Stolen Masterpiece The Journey of Leonardo’s Tavola Doria Ends
From Naples to Switzerland then Germany and Japan and back to Italy, the journey of Leonardo’s “Tavola Doria” reads like a gap year itinerary. After being stolen from a family in Naples in 1960, this elusive work is finally making a return to its home country.
Leonardo da Vinci is arguably one of the greatest minds the world has seen, but his artistic output consists primarily of sketches and incomplete works. The Tavola Doria is shrouded in uncertainty, like many of Leonardo’s works, but it is thought to be a panel from a wall-painting in the Palazzo Vecchio in Florence. The painting, dating from 1505, depicts a scene from the mid-fifteenth century battle known as the Battle of Anghiari. The oil on panel work features a group of horsemen engaged in a fierce battle. The work is question is likely not by Leonardo’s own hand but rather a near contemporaneous copy. The theft of the panel is just the latest in the series of mysteries surrounding the great Renaissance master. The wall where the original was meant to be placed now holds a work by Giorgio Vasari and scholars debate whether Leonardo’s famed battle fresco is actually still underneath Vasari’s work.

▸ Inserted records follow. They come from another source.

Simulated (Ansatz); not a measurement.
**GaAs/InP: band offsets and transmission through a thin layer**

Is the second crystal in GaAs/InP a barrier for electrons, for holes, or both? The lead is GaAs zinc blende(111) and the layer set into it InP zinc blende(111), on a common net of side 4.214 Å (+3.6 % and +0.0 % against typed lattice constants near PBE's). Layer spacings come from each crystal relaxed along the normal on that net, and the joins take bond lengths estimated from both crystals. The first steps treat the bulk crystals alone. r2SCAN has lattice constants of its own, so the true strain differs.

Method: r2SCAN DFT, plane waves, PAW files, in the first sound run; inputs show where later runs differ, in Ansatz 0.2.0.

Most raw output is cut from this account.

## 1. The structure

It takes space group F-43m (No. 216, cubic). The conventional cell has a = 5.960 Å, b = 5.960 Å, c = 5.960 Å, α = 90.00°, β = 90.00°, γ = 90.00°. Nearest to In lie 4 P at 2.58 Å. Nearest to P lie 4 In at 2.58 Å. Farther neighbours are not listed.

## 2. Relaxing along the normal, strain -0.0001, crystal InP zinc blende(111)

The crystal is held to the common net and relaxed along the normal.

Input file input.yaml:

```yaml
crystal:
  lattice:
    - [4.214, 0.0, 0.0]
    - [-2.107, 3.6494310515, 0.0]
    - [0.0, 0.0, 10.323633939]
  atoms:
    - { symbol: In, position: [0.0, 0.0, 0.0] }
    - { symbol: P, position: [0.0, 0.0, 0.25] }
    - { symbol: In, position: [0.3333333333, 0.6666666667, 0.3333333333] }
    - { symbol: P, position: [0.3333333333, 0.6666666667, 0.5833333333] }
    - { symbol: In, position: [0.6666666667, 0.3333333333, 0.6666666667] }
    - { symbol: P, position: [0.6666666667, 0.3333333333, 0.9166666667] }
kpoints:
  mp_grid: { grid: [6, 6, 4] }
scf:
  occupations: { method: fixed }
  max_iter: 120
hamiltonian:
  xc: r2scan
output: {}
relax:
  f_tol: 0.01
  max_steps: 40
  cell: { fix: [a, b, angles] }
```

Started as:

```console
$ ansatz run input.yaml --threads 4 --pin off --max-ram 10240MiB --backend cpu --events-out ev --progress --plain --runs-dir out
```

The Tavola Doria was stolen from a Neapolitan family in 1940 where is traveled via black market dealings into Switzerland. It has been documented that the piece was in Germany during the 1960s undergoing restoration before going to New York and subsequently Japan. Little is known regarding the theft and much detective work has been done to retrace its steps. In 1992 the painting was rediscovered in Japan for the past two decades, Japanese and Italian officials have been in discussion as to the fate of the work. This week the Tavola Doria has been put on display at the Quirinale Palace, the home of Italian President, Giorgio Napolitano. Early in the new year the panel will move to a more permanent place in the Uffizi Gallery. The arrangements with the Tokyo Fuji Art Museum call for a 26-year joint ownership of the work, though the fate after this point is yet to be determined.